Plenty of file formats support this, but they're generally for DAWs and not for ...

colmmacc · on Dec 6, 2022

AAC is already interleaved multi-channel. Two-channel L/R is obviously very common for music, but spatial audio and Dolby Atmos comes with more channels (up to 128, which can be arranged and binned into "beds"). 5.1 (6 channels) and 7.1 (8 channels) are also common for video. Having dedicated/isolated vocal tracks as a channel very trivial in the format. I'd expect this is how it's done, and not ML, because Apple have already been driving mixing and end to end workflow with studios for Spatial audio and mastered for iTunes.

nkozyra · on Dec 6, 2022

Channel and spatial/binaural tracks I'd expect, but separated tracks for instruments/vocals is a lot more time consuming and the kind of thing that studios/producers/masterers would bluster at enough that I wouldn't expect it to come close to giving Apple the volume they'd likely want.

It absolutely could be done, I just think that Apple would want very good coverage and studios would be very slow to provide this format.

colmmacc · on Dec 6, 2022

Apple need the labels either way. They can't just go creating new derived works without a license, and the artists and producers would far prefer to avoid the artifacts of something that is overly automated.

It's already become pretty common for studios and labels to make stems available (stems are full multi-track files that can be used with a DAW) to industry insiders and even the public sometimes. There's a community of remixers, samplers, even a small cottage industry of YouTubers who work with these regularly. It wouldn't take them more than a few minutes per track to annotate which channel is vocals.

nkozyra · on Dec 7, 2022

Stems are usually lossless files and have an intended purpose for remixing.

Do you stop at instruments and vocals or are we talking 100+ tracks? It strikes me as nontrivial work for very limited purpose. Apple can turn your vocals down so now your exports have to include extra tracks? I don't think that's a good enough sell. The labels do care about this use case.

munificent · on Dec 6, 2022

It makes a lot of sense for an audio file format to support multiple tracks when each track is intended to target a different output device (left and right speakers, etc.)

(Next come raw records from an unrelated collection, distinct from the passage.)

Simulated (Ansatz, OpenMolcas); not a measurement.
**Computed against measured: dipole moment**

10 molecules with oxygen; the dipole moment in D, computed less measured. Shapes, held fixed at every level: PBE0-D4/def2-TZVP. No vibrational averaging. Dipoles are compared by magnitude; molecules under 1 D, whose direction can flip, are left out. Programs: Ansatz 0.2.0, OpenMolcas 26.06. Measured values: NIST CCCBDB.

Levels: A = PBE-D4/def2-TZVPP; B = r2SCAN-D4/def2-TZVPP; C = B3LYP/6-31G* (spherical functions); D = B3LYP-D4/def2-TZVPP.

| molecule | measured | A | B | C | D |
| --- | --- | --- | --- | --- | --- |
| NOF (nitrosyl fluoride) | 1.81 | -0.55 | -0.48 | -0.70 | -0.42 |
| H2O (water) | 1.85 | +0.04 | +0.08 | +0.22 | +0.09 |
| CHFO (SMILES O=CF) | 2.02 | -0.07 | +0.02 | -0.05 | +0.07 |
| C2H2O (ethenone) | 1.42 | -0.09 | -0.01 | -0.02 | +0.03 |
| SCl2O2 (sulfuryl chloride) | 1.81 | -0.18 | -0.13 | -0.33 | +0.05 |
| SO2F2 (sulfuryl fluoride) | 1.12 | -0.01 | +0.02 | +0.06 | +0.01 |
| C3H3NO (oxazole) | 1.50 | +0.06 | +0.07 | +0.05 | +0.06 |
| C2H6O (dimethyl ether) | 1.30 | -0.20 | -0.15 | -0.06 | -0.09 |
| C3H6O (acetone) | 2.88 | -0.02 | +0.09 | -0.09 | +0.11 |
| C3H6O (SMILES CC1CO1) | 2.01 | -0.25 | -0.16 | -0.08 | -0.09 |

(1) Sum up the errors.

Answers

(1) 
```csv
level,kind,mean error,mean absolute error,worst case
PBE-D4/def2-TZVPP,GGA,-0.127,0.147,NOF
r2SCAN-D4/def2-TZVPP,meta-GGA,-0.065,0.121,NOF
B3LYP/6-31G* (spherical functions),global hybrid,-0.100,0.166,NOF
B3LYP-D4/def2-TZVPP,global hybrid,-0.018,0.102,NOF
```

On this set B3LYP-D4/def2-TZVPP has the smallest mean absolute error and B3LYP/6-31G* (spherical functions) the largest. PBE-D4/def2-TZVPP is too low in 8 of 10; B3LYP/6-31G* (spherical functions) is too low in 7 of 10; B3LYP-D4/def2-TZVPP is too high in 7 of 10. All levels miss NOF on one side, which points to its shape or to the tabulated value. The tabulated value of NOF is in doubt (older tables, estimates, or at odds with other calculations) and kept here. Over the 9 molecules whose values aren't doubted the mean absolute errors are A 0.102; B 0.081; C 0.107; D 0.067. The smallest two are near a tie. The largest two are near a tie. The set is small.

It makes less sense when the intent is to mix those tracks together and send them to a single output device. Producers and audio engineers want full control over that mixing process because it's almost never just a simple sum. They are doing audio compression (sometimes multi-band), dynamic EQ, saturation, limiting, etc. They wouldn't want to give that up, because it's an essential part of making a good sounding recording.